The Tara Canyon is the deepest canyon in Europe and the second deepest in the world, after the Grand Canyon. It’s a lush, green, wild place that falls inside Durmitor National Park. Undeniably, the best way to see the Tara Canyon is by rafting down it. Thrilling rafting tours navigate the Tara River’s rapids, which are interspersed with relaxed paddling, swimming and photo stops. The water is some of the purest in Europe and is crystal clear.
After looking up at the Tara Canyon from below, it’s time to appreciate its 50 shades of green from above… sailing across it secured only by a rope. Dangling 170m above the Tara River bed, a zipline cable connects the two sides of the Tara Canyon. Those who are brave enough to take the ride get staggering views as they hurtle across the canyon.
Montenegro’s rocky landscape makes it ideal for canyoning. Nevidio Canyon is the most popular canyoning destination, and the six-hour tour is for true thrill-seekers. Once inside the canyon, the only way to get out is by climbing, swimming, sliding and jumping through the narrow spaces between cliffs to the other end. Physically challenging, canyoning in Montenegro is a mind-blowing experience for adventure lovers.
There’s no better way to see Montenegro’s stunning scenery than from the air, and from a parachute might just be the very best way. Whether it’s gliding over some of the mountain lakes or spiralling down towards the golden beaches of Budva, paragliding in Montenegro offers a unique birds-eye view and thrills!

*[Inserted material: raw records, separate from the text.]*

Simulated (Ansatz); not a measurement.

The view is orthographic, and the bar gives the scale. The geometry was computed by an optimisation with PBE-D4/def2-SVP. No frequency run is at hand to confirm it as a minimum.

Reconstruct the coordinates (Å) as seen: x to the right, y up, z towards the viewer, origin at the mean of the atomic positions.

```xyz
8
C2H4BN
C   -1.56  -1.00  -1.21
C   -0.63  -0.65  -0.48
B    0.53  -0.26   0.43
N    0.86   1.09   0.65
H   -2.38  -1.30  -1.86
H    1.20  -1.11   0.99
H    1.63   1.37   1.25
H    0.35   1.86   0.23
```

The Bay of Kotor’s idyllic villages and calm waters are ideal for exploration by kayak. For those who’d like to go further afield, Mamula Island’s former prison fortress makes an excellent destination. Kayaking out to Lustica Peninsula’s Blue Cave offers the opportunity to explore hidden coves, go cliff diving and snorkel in the crystalline waters. Inland, Skadar Lake has island monasteries, freshwater beaches, reed canals and wildlife that are all begging to be discovered by kayak.
Montenegro’s mountainous geography and five national parks make it a hiker’s dream. Experienced hikers love to challenge themselves in Montenegro’s remote Prokletije (meaning ‘cursed’) mountain range on the Albanian border. Durmitor National Park’s Bobotov Kuk trail and numerous mountain-top lakes are firm favourites with hikers looking for beautiful scenery and moderate trails. The coastal areas are full of easy-to-challenging trails along ancient military paths, which lead past abandoned fortresses and wow walkers with their stunning views.
Montenegro’s mountainous interior is a winter wonderland just waiting to be discovered. Snow covers the north of the country for around four months a year and there are two small ski fields, one in Durmitor National Park and one in Kolasin, near Biogradska Gora National Park. As well as skiing and snowboarding, snow-lovers can go snowshoeing, mountaineering and snowmobiling.
Again, Montenegro’s mountains provide the perfect backdrop for adventure. Whether it’s following centuries-old trails through verdant forest, galloping along open plains or splashing through a mountain lake, a guided horse trek is an unforgettable way to explore some of Montenegro’s most rugged and beautiful wilderness.
Montenegro is criss-crossed with old Austrian carriageways and trails ideal for mountain biking. The Bay of Kotor’s Vrmac Ridge offers challenging trails for all levels (world champion of downhill mountain biking Greg Minaar has ridden here). Visitors to the bay can take a guided mountain biking tour on the ridge. Inland, Durmitor National Park’s Dobri Do has a downhill track.
For those who like their two-wheel action a little more sedate, there are some fabulous rides. The 42km road around the Bay of Kotor is one of the most scenic, and riders can stop to explore seaside hamlets. The ride down the Ladder of Kotor, with its 25 hairpin turns and glorious views of the Bay of Kotor, is unforgettable. Also, Lake Skadar has a plethora of rail and forest trails that wind through Montenegro’s best wine country.
Taking the adventure underwater, Montenegro’s coastline of rugged sea caves and shipwrecks is a magical place to dive. With summer temperatures of up to 28°C and visibility of over 20m along the Adriatic coast, it’s the perfect place to take a diving excursion or diving course.
Velika Plaza beach in Ulcinj is a mecca for kite surfers looking for a trendy destination, reliable weather and waves. The 12km long stretch of sandy beach is ideal for learners and more experienced riders. The beach is also home to one of Montenegro’s best music festivals, the Southern Soul Festival, and sweet, juicy Ulcinj watermelons.